Meet some of our busy engineers, product managers and technical team members – who are working from home at the moment, but still have plenty of big projects in the pipeline.
Ann is a Senior Research Scientist and has worked in our New York office for just over a year. She spoke to us from her apartment in Fort Greene, which she shares with her husband and two rescue dogs, Birdie and Buttercup.
I like to start the day slowly – I’m not a morning person, so my husband kindly walks the dogs while I enjoy the peace and quiet, and wake myself up with a matcha or kombucha. After that, I’m more ready to get going and start to think about the day ahead of me.

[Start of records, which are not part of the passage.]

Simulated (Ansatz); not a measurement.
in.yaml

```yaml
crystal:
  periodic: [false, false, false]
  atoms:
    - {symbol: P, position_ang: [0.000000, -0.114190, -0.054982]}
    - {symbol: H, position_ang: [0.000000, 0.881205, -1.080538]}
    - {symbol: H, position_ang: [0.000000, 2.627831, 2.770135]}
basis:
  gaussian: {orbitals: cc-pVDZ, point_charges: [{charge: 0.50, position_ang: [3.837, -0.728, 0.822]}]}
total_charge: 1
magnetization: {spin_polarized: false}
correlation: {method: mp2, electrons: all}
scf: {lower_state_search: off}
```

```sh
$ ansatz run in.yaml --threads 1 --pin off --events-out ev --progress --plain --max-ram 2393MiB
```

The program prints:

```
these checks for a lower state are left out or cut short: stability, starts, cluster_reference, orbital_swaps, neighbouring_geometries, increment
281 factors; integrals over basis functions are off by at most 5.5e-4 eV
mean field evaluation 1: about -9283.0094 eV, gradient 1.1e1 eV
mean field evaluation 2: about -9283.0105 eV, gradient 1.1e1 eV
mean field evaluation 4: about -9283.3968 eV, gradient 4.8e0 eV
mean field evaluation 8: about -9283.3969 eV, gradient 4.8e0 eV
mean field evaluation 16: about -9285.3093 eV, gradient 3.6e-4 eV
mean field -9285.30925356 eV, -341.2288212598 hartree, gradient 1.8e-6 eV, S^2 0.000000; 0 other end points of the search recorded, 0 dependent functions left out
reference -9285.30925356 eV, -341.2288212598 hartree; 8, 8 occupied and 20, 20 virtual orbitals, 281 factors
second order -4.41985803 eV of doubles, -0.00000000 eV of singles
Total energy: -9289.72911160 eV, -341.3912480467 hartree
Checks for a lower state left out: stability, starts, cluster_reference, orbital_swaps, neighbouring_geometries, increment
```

First, I check my emails and Slack messages, and deal with anything that needs my immediate attention. I’m a researcher in a Lab dedicated to language technologies, and my job involves applied machine learning – specifically, applied to natural language data and problems. Like many people who work in this field, I have a background in computer science, natural language processing and linguistics. And my team is part of the Tech Research team that sits within the wider Personalization organization at Spotify.
For the last year, I’ve been working on a super exciting project – and this week, we got to tell the world about it! We’re publicly releasing a huge data set of podcasts with transcripts, and organizing a public challenge around it in conjunction with the National Institute of Standards and Technology and the Text Retrieval Conference. Since podcasts are still a relatively new medium, the idea behind the project is to engage with the broader research community, get more people excited about working with podcast data, and draw attention to all the awesome research we have here at Spotify. It’s been a really big organizational effort and we’ve had to do a tremendous amount of work to get the data put together, formulate the tasks in the challenge and start to build our models. It’s also been an amazing thing to be part of on a personal level – it’s allowed me to get to know so many different people in so many different parts of the organization, from product and design to PR and legal. What’s more, it has the potential to really move the needle forward on podcast research, as well as Spotify’s research in the natural language space.
In the last few weeks – with this project approaching the finish line – I’ve been super busy and have had daily stand-ups with my team and regular meetings with external collaborators. But things aren’t always that way. Much of the work we do in research is pretty self-directed and moves in a different rhythm to that of an engineering or product team.
Around 1pm, I grab something simple to eat and take Birdie and Buttercup out for another run around our local park. They’re quite a handful, but always entertaining and they love having us around so much at the moment. I have to admit that I really enjoy working from home – my team is spread across New York, Boston and Stockholm anyway, so we’re accustomed to remote and distributed ways of working and haven’t found it too much of a challenge so far.
My mornings tend to be stacked with meetings, but my afternoons are when I can generally concentrate on developing and delivering my actual work. I have to be very proactive about setting boundaries and carving out dedicated, focused research time – otherwise it’s all too easy to get pulled in a million different directions and never get down to doing the real meat-and-bones of my job.
As well as my usual research work and podcast project, I’m also organizing the first-ever industry track at a conference called COLING’2020, which was due to take place this summer and will now hopefully go ahead in December. Our industry is undergoing a very interesting transition right now, because historically all the top-tier research happened in academia and that’s just not the case any more. People like us are now doing as much of the cutting-edge research that’s defining the shape of things to come. And that’s what we want to explore through this track, as well as some of the industry’s burning issues like privacy, fairness and algorithmic responsibility.
I’m terrible at stopping work and switching off my laptop at a sensible time. Usually, I do my best to wrap things up at 6pm, but that’s been out the window recently! Now that we’ve released our big podcast project, I’m hoping to return to a more normal routine though – one of the things I like about Spotify is that people recognize the importance of work/life balance. So over the next few weeks, I’m looking forward to having my evenings back – my favorite ballet studio has just started streaming classes online and I’m over the moon that I’ll be able to join in after work.